By 2035, IHS Automotive projects that 5.7 million vehicles sold in China will be equipped with some level of autonomy, making China the largest market for autonomous vehicles.
Sales of autonomous vehicles worldwide are forecast to increase much faster than previously expected, thanks to a substantial increase in R&D investment through the automotive industry, according to market research firm IHS Automotive.
IHS Automotive, the automotive research arm of IHS Inc., issued a new forecast last week calling for some 76 million autonomous vehicles to be sold worldwide through 2035. The forecast calls for annual sales to grow from about 600,000 in 2025 to 21 million in 2035, a compound annual growth rate of 43% over the 10-year period.
Much of the early growth in sales is expected to occur in the U.S., where autonomous vehicles will be first deployed in 2020, and China, according to the Southfield, Michigan-based market research firm.
The forecast for 2035 sales is an increase of about 175% compared to the previous forecast from IHS. The firm has also raised substantially its projections for sales in earlier years, said Jeremy Carlson, principal analyst at IHS Automotive., in an email exchange with EE Times.
Carlson said IHS generally doesn’t compare its forecasts with previous iterations because they are constantly being updated, but in this case the increase is significant because based on recent developments the firm’s analysts “expect these technologies to find a home in more substantial ways around the world given all of the recent market activity.”
In a statement, Carlson said IHS expects entirely new vehicle segments to be created in addition to traditional vehicles adding autonomous capabilities. “Consumers gain new choices in personal mobility to complement mass transit, and these new choices will increasingly use battery electric and other efficient means of propulsion,” Carlson said.
The revised forecast is based on new developments such as the rise of ride sharing and car sharing programs, increased investment in autonomous car technology and regulatory activity, among other factors, IHS said. The forecast considers increasing investment in autonomy by automotive OEMs, suppliers and technology companies, as well growth in R&D centres and improved efficiencies, IHS said.

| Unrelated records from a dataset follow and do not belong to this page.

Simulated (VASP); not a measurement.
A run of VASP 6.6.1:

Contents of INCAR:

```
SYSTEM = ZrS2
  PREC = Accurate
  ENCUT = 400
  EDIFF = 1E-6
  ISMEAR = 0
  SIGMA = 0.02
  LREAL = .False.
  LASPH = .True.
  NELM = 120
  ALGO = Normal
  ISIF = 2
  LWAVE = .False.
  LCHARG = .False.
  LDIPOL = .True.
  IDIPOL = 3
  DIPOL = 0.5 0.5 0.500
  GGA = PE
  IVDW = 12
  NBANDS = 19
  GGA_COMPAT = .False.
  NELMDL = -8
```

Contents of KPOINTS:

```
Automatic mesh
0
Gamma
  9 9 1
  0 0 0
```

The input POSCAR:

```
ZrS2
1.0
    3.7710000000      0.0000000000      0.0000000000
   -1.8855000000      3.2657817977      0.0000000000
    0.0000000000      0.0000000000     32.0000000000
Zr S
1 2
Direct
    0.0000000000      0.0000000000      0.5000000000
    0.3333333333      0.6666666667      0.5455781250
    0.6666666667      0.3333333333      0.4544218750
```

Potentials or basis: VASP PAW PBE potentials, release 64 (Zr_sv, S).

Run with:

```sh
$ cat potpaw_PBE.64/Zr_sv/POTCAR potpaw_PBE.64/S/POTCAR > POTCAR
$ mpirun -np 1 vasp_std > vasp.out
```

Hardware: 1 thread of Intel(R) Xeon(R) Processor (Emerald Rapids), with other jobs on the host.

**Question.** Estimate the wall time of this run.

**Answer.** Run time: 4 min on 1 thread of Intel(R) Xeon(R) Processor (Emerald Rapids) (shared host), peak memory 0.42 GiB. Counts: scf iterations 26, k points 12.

IHS projects that several thousand autonomous vehicles will be sold in the U.S. in 2020 as the nation works through challenges posed by regulation, liability and consumer acceptance. Sales of autonomous cars in the U.S. are projected to grow to 4.5 million vehicles by 2035, according to the IHS forecast.
The forecast calls for growth in China to be more rapid, despite a later start than in the U.S. By 2035, the firm projects that 5.7 million vehicles sold in China will be equipped with some level of autonomy, making China the largest market for autonomous vehicles.
Autonomous vehicle deployment will continue to be challenged by threats including software reliability and cybersecurity, though improvement has been shown in both areas, IHS said. The implementation of rules, regulations and laws around autonomous driving will also continue to prove challenging, according to the firm.
“Increasing competition from the high-tech and other industries is accelerating the auto industry’s autonomous software and cybersecurity development efforts,” said Egil Juliussen, director of research at IHS Automotive.
“Those who don’t adjust to a changing world will unfortunately be left behind, or will at least face a very different industry,” Carlson added.